Graveyard Keeper (Alpha version)
Developed by Lazy Bear Games, Published by tinyBuild
Note: The version we are reviewing is an Alpha version, with the full release review coming soon. As such, many elements were not available or otherwise incomplete.
Graveyard Keeper sees you become the local graveyard keeper after having been mysteriously transported from the present day to a chore-heavy medieval society. Your mission: manage the various corpse-related properties under your jurisdiction in order to complete quests and other busywork that will probably lead to creating a magic portal back home.
The multitude of tasks involve resource gathering, like woodcutting, mining, farming, and autopsies. Raw resources get processed into useable materials at specialized workstations, which are constructed with materials from traders or other workstations, while more bodies are delivered that need to be autopsied and buried. Then you've got the graves themselves, which need decorations to maximize the overall quality of your graveyard, and crops and meat from bodies need to be turned into food to get more energy to do more work before having to go sleep. Then there's the work you'll need to do that will get you burial certificates and other valuables that can be sold to the nearby village for money, which you'll spend on rare materials to repair your tools, etc. There is a LOT to do in this game, and it's important to plan things out.
Story & Flow
In addition to the grueling manual labor, there are numerous denizens of the land that need you to craft or fetch specific items, or offer important services. These encounters essentially make up the story, which only moves forward as you get people what they want. Completing quests often gives you valuable resources, perks, and blueprints, which leads back into the... cycle outlined above. The main quest, finding a way home, will more or less introduce you to the majority of characters and locations. Certain characters are only active on a particular day of the week and only for a small portion of that day, which can set you back an entire week if you were late or forgot a crucial item.
There is no time limit or apparent threat. The journey is yours to define. The only struggle is that of the working stiff; having to scrounge for materials and cash, trying to plan out an efficient work-flow, finding a way to finagle 5 bars of iron ore from the mountains to your house in one trip. It is difficult to not get lost in the minutia of tasks and goals both short and long term, while it is very easy to become frustrated with the lack of convenience or direction.
Graphics and Sound
The game's art direction is superb. Characters, objects, and the environment are rendered with sprites, which are all very clean, well animated, and dynamic. Trees and plants have a nice looseness that is disturbed as you brush past or harvest them. Water shimmers and flows, and weather effects, while not having any apparent effect on the game, look great.

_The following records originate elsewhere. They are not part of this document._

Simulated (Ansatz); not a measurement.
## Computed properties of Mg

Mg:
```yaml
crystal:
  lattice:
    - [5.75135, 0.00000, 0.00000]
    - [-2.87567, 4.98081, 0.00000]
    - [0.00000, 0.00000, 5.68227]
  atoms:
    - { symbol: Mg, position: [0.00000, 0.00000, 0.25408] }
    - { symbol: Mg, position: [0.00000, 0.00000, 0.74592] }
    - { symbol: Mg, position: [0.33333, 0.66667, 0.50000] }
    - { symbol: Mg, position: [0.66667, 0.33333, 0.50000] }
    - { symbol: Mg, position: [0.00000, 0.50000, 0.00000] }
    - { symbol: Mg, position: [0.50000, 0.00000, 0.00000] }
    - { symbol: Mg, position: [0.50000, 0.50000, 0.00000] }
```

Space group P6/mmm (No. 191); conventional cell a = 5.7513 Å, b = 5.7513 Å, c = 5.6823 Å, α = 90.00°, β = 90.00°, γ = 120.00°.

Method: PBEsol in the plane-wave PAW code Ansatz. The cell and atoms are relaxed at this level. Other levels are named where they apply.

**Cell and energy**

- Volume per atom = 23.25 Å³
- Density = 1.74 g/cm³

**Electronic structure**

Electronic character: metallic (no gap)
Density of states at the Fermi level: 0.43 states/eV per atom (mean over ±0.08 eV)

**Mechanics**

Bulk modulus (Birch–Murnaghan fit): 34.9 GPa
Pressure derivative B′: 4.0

Unfortunately, the user interface is far too simple and often unhelpful. Time is represented by a rotating sun/moon dial surrounded by the days of the week, and your energy is shown as a blue bar. These metrics are not very accurate and lead to lots of guessing. You also cannot view blueprints or recipes in your notebook, leading to a lot of running around to specific construction desks to see what materials are needed. There is a log of known characters with any corresponding tasks associated with them, but it is criminally vague and has no other information (like what they sell and buy, or their location). Most elements of the UI and workstations are a mystery, with no instruction on how to use or find things.
The music tracks are put together well enough with soft melodies, though each area typically has one track that gets played repeatedly until the day ends or you leave the area. They now live inside my brain where I am cursed to hear them over and over until I am dead. The majority of sound effects are related to your actions, like walking, chopping, digging, or opening stuff; these are generally satisfying to listen to and fit their corresponding action well. Characters speak with garbled gibberish, which fits the style well.